Although Restaurant Girl Speaks is more of a ranting gossip blog than a bonafide food blog, I'm finally including a recipe to cook something South American at the request of one of my readers. This recipe for Empanadas de Pino was torn directly from the Footprint guide to Chile, which Valentino's dad (who was a chef for years at 42 Degrees before it went away) gave me before I left to stay with his family here. He says it's authentic, and he's a bitchin' cook (anyone who gleefully announces on Superbowl Sunday, "Hey guys, I got a deep fryer! What should we put in it?" while sipping a beer at 11am is alright in MY book) so I believe him. Here it is:
"Although other fillings are used nowadays for empanadas, the traditional filling is pino, a mixture of meat, onions, and spices. Most Chilean families have their own recipes: this one was kindly supplied by Manuel and Ximena Fernandez.
Ingredients (to make 20 empanadas--they're small).
Pastry: 1 kg flour; 125 grams margarine, butter, or lard; 1 level spoonful salt; cold water.
Filling: 600 grams meat, chopped into small pieces (or lean minced meat); 2 large onions; 4-5 tsp. cooking oil; tsp. each of cumin, black pepper, chili powder, and paprika; 3 cloves garlic, finely chopped; salt to taste; 4 hardboiled eggs; 1 tsp. flour; 20 black olives; 40 raisins.
Pastry: in a bowl mix the flour and margarine, add salt (dissolved in 1/2 cup water), gradually add more water to make a soft but consistent pastry and leave it for at least 1 hour, then knead it for 10 minutes before replacing it in the bowl and leaving it covered with a clean cloth.
Filling: heat the cooking oil in a large pan or pot, then add the onion and fry for about 8 minutes. Add spices and salt, then fry for 2 minutes. Add meat and fry for 15 minutes, stirring continuously, until the onions are crystal-like and softly cooked. Add the flour, lower the heat, and simmer for 5 minutes. Leave the mixture overnight. Shell the eggs and cut each lengthwise into 5 pieces.

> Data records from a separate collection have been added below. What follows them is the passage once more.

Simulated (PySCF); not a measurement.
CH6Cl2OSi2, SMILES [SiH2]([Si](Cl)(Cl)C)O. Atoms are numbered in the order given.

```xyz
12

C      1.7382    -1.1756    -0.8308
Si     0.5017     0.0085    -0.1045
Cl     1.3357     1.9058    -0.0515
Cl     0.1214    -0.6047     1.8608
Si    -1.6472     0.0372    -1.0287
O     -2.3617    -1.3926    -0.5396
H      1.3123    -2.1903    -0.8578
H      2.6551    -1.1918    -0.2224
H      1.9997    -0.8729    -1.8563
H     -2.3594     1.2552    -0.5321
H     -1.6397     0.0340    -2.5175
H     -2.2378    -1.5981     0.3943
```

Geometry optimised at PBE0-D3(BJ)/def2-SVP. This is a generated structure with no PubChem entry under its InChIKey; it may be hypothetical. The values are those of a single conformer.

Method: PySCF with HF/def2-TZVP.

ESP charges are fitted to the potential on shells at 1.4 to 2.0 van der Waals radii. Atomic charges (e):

Making the empanadas: Divide the pastry into 20 pieces, then roll each piece into a thin round shape. One one hemisphere of each piece of pastry place the following: 1 piece of egg; 1 heaped teaspoon of the filling; 2 rasins and 1 olive. Carefully paint the rim of each piece of pastry with water, then fold the empty hemisphere over to enclose the filling, press the rim down. You should now have a semicircular turnover: paint the outer rim with water and fold it down again towards the center of the empanada.
Bake the empanadas in a preheated oven at 200 degrees Celsius. After about 5 minutes, reduce the heat to 150 and bake for a further 14 minutes until the empanadas are nicely browned. To improve their appearance, paint the empanadas with a thin coat of cold water as asoon as you remove them from the oven. Serve hot, with Chilean red wine."
I haven't tried this recipe, so if you do, let me know how it turns out. I just serve the stuff, hey, when I figured out at age 19 that the bussers were making twice what I was getting paid in the kitchen, I made the switch, although I adored cooking. Now I leave it to other people.